Whitehall City Council likely will vote on a shopping-cart ordinance April 2.
The ordinance is scheduled for a third and final reading at the next regularly scheduled meeting of Whitehall City Council, at 7 p.m. Tuesday, April 2, at Whitehall City Hall, 360 S. Yearling Road.
In an effort to deter the abandonment of shopping carts on city streets, city officials proposed the ordinance that would make private possession of a shopping cart a minor misdemeanor, which carries a maximum $150 fine.
The legislation goes a step further by holding retailers culpable for not properly securing shopping carts or keeping parking lots clear of them.
Whitehall council members were set to enact the ordinance March 19, but at the request of the administration, members tabled it until the April 2 meeting.

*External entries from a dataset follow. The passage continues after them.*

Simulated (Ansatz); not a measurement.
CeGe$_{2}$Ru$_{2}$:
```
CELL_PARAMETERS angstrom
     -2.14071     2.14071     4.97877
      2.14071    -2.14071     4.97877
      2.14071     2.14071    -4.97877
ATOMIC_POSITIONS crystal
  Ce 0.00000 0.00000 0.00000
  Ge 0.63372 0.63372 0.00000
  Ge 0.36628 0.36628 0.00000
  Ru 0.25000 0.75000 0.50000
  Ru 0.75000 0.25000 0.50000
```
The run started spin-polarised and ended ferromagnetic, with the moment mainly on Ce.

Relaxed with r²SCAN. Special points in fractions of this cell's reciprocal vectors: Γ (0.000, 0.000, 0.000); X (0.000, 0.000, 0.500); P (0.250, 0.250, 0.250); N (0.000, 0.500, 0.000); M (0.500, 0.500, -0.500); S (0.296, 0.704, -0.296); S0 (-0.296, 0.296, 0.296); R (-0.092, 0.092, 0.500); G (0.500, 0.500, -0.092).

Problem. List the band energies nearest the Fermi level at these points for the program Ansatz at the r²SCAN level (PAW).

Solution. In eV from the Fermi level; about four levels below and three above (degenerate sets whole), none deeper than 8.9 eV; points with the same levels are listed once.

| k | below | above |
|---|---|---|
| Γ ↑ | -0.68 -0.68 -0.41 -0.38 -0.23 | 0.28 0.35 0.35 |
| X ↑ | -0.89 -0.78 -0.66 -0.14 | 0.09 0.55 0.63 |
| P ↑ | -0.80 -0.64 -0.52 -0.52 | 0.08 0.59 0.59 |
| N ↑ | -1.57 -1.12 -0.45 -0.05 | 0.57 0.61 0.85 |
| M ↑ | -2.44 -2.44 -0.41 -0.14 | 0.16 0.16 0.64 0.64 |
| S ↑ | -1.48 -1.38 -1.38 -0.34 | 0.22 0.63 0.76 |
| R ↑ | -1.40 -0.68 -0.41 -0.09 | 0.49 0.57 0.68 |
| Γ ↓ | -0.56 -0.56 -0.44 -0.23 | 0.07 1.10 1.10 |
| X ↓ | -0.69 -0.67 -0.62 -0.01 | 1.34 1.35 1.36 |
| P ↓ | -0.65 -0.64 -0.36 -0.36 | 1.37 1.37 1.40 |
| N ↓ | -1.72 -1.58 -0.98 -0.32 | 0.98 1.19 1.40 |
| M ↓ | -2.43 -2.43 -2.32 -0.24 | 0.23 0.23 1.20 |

The decision was not unanimous. In a 4-3 vote, members tabled the ordinance.
Whitehall Mayor Kim Maggard and service director Ray Ogden said they sought the postponement to allow retailers to provide further suggestions concerning the legislation, but some council members opined that retailers had due notice.
"These businesses had ample time but waited until the 11th hour," Ward 1 Councilman Chris Rodriguez said March 19. "I don't see a need to drag this out, but we will have the discussion and see where it goes."
Rodriguez, Ward 3 Councilman Leo Knoblauch and at-large Councilman Robert Bailey opposed tabling the ordinance. Ward 2 Councilman Wes Kantor, Ward 4 Councilman Van Gregg and at-large council members Karen Conison and Leslie LaCorte voted in favor of the postponement.
"I asked for it to be tabled because I think it is in the best interest to hear what (retailers) have to say," Maggard said. "I'm disappointed they waited until the 11th hour, but I want to be reasonable to our business community."
Ogden received a March 15 letter from Jackie Siekmann, media- and government-relations manager for Kroger, seeking a postponement.
Siekmann said the company had become aware of the proposed ordinance Feb. 20 in a letter from the city, sent after the ordinance was introduced at the Feb. 19 council meeting.
"We plan to attend the meeting (March 19) to voice our concerns with this ordinance, but we respectfully ask that you table the vote so we can have further discussions," Siekmann wrote.
No representative from Kroger addressed council during the March 19 meeting. Siekmann did not return a call from ThisWeek Whitehall News concerning the legislation.
In the letter, the Kroger official wrote that the proposed ordinance "would criminalize our business when we are the victims of theft." The company wrote that employees regularly retrieve carts and a third-party collects carts from nearby areas.
Ogden said only Kroger responded to the city after letters were sent to 10 Whitehall retailers in February.
"We will listen to (the retailers), but we also plan to move forward," Ogden said.
The proposed ordinance is meant to rid the city of the blight that abandoned and off-premises shopping carts create in the city, Maggard said.
"It's a particular problem at bus stops," Ogden said, particularly along East Main Street, East Broad Street and South Hamilton Road. "You'd think (the retail stores) would not want to lose the carts, but that's not what we're seeing."
Removal of carts always has been considered a theft, Ogden said, but retailers typically don't file reports, so city officials simply impounded abandoned carts, almost all with marks identifying the owner. The city has collected more than 100 carts since late last year, and none has been claimed, he said. The city charges $20 to release impounded carts.
The new ordinance would require retailers to place signs, in English and in Spanish, advising customers that theft is a crime. It further requires retailers, when the store is closed, to place carts in a secure area.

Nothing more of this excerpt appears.